Court rules that Workers' Party-run town council broke law when it held CNY fair

(From left) Defence lawyers Peter Low and Terence Tan with AHPETC vice-chairmen Png Eng Huat and Pritam Singh on Nov 28, 2014. -- ST PHOTO: WONG KWAI CHOW
(From left) Defence lawyers Peter Low and Terence Tan with AHPETC vice-chairmen Png Eng Huat and Pritam Singh on Nov 28, 2014. -- ST PHOTO: WONG KWAI CHOW

SINGAPORE - The Workers' Party-run town council broke the law when it held a Chinese New Year event earlier this year without a permit, a district court ruled on Friday.

District Judge Victor Yeo will pass sentence on Dec 24.

The Aljunied-Hougang-Punggol East Town Council (AHPETC) can be fined up to $1,000 under Section 35 of the Environmental Public Health Act (EPHA), which states that the organisation of "any temporary fair, stage show or other such function or activity" requires a permit.

The town council organised the event from Jan 9 to Jan 30 this year but it was not given a permit by the National Environment Agency (NEA) because its application forms were incomplete.

The town council argued that the event was a "community event" or a "mini-fair" and disputed the NEA's assertions that it was a "trade fair" or a "temporary fair" for which a permit was required.

District Judge Yeo agreed with the NEA.

He found that the defence was "wholly misconceived" in arguing that the event - which had five stalls selling festive decorations, cookies, flowers, assorted fruit and potted plants in a space almost the size of three tennis courts - was a "community event" or "mini-fair" held within a common space that was managed by the town council, and so did not need a permit.

AHPETC's lawyers Peter Low and Terence Tan pointed to Section 18 of the Town Councils Act, which says a town council is to "control, manage, maintain and improve the common property of residential and commercial property in the housing estates".

But District Judge Yeo said the Town Councils Act was enacted for wholly different purposes, and added that these were separate issues with "clearly no conflict" with one another.

The Town Councils Act deals with municipal matters, and was enacted to devolve some of the Housing Board's powers to local constituency leaders, he noted.

"There is nothing to suggest that Section 35 of the EPHA runs counter to, or impinges on, the function, powers and duties vested in a town council" because it was "concerned with the wider environmental and public health concerns which affect the public at large", he said.

District Judge Yeo also agreed with lawyers for the NEA that the Town Councils Act does not "give the town council carte blanche without any regard of requirements of prevailing laws and regulations of the land".
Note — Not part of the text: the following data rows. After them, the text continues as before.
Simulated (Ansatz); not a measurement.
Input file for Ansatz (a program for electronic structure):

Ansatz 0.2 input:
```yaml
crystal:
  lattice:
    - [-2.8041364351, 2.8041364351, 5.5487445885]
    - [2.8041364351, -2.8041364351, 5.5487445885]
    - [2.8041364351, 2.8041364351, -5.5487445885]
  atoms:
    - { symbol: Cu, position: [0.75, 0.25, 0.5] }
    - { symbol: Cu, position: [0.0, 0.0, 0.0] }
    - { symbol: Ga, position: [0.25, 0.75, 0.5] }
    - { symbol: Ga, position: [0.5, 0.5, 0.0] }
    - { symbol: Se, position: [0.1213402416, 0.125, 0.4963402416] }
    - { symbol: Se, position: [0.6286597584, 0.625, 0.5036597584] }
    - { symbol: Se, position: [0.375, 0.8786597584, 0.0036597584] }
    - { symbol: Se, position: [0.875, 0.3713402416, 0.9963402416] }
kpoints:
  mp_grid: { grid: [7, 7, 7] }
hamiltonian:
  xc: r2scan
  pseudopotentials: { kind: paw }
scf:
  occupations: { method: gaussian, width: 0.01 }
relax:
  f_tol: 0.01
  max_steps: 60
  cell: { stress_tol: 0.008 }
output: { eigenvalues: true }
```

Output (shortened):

He also disagreed with the town council when it said that it had taken reasonable care not to flout the law.

He noted that it did not, at any point in time, raise its doubts to the NEA over whether a permit was required for their event.

"The true objection in my view appeared to be the conditions stated in the application form and not that a permit was required per se," he said.

The court previously heard that the town council submitted forms such as for fire safety. But it did not get a letter of approval from the area's Citizens Consultative Committee because the town council deemed the requirement "unreasonable".

District Judge Yeo said that it was not appropriate for the court, nor was the case the appropriate forum "to examine the conditions, given that it would not change the issue of non-issuance of a permit".

He added: "For the defence to now vigorously mount a challenge that there is no requirement for the town council to apply for a permit is simply unconvincing to say the least."

AHPETC's two vice-chairmen, Mr Pritam Singh and Mr Png Eng Huat, told reporters after the hearing: "We are disappointed with the verdict but we will consult our lawyers on our legal options and do not rule anything out."

They also said that the WP Members of Parliament are contributing to the lawyers' fees, and that no Town Council funds are being used in connection with the case.

Separately, the NEA, in a statement issued on Friday night, reminded that operators of temporary fairs need a license for such events. This is to address public health concerns and disamenities such as food hygiene, waste management and noise nuisance arising from temporary fairs.

It added that between 2011 and Oct 31 this year, it took action against 16 unlicensed fair operators. These fairs were held at Tampines, Toa Payoh, Simei, Clementi, Kovan City, Bukit Merah, Kampong Glam, Chinatown, Serangoon North, Rivervale Walk and Tanglin Halt.